EL SEGUNDO – Like everyone else, Tyler Ennis found out on Twitter.
Ennis was in his hotel room on Thursday morning in New Orleans, after the Houston Rockets had returned from their morning shootaround and before the NBA trade deadline hit. He was scrolling through the social-media application on his phone when a handful of notifications arrived with news.
The 22-year-old guard had been dealt to the Lakers.
“It was a quick turnaround from there,” Ennis said.
The itinerary followed with a short return flight to Houston later in the day.
On Friday, he flew to Los Angeles.
On Saturday, he joined the Lakers for his first practice with the team.
Ennis had prepared to be traded for most of the past week. His name had circulated in trade rumors, along with other teammates, including Corey Brewer, a veteran forward who came to the Lakers in a separate deal for Lou Williams.
The Toyota Sports Center was not an unfamiliar sight. He was at the Lakers’ facility for pre-draft workouts three years ago.
“It feels like I was here yesterday,” he said.
This will be his fourth NBA team in his third season. The Syracuse product was selected by the Phoenix Suns in the first round of the 2014 draft.
“I’ve been traded, I’ve been on different teams, winning teams, losing teams,” he said, “so I’ve seen a lot in my couple years in the league.”

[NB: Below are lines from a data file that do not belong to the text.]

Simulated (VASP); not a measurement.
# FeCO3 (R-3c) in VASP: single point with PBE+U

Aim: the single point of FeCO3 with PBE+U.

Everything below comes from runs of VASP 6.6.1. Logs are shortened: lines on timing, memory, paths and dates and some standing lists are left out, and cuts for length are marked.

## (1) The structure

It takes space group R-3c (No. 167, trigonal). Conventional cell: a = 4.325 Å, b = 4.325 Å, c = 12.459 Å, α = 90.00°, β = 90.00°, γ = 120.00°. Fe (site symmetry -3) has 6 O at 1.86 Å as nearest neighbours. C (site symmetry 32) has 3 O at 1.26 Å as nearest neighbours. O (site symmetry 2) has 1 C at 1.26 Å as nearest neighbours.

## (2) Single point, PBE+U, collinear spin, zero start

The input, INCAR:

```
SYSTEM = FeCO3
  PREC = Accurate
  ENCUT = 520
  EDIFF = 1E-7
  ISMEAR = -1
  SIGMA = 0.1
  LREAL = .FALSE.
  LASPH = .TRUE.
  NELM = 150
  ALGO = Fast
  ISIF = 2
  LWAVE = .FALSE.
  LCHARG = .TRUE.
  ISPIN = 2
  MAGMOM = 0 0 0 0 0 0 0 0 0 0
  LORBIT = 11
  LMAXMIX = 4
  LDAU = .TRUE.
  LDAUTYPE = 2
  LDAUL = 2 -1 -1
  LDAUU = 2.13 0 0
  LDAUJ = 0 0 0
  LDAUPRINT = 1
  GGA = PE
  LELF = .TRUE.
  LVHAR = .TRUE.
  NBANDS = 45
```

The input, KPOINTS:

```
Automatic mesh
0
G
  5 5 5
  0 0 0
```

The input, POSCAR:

But with Houston, he was averaging a career-low 6.3 minutes per game.
On the Lakers, he will come off the bench and see a chance for more minutes. How much remains unclear.
Ennis could see somewhat of an audition with the Lakers over the final two months of the regular season, starting Sunday against the San Antonio Spurs.
One reason, an ESPN report published later Saturday said that the Lakers were looking at the possibility of buying out the contract of backup point guard Jose Calderon, thereby releasing him and creating another opening in the backcourt rotation.
Ennis said he felt he already had a good relationship with Walton, who contacted him by phone Thursday shortly after the trade.
“That made me feel a lot more comfortable,” Ennis said, “and I think just giving guys the freedom that he gives and me being a point guard that can make plays, I think it’s going to go hand in hand.”
Magic Johnson, the Hall of Fame guard who was named the Lakers’ president of basketball operations last week, sat behind the team’s bench during the loss Friday night against the Thunder in Oklahoma City.
His presence was felt.
“He’s one of those people that when he’s sitting two rows up, you notice him,” Walton said. “I enjoy it. I like it.”
It was the first game the Lakers had played since the All-Star break and since Johnson began heading the front office.
But Walton said the arrival of Johnson would not impact how he coaches the team.
“We have our vision and our goal with what we’re trying to do,” Walton said. “We’ve had great talks. It’s one of the great things about working with Magic. He’s said multiple times he’s not going to come down here and try to coach. Coaching is my job and my staff’s job. Why would he, in his job, try to come down here and tell us how to coach and what he thinks we should do? We’re doing the same stuff down here. We definitely bounce ideas off each other, what he sees. Of course I value the opinion of someone who is one of the all-time greats in this game. But it’s not going to change how we coach the team.”
Lakers assistant Brian Shaw was chatting with some players after practice Saturday. Shaw had not traveled with the team during its trip to Oklahoma City because he was sick.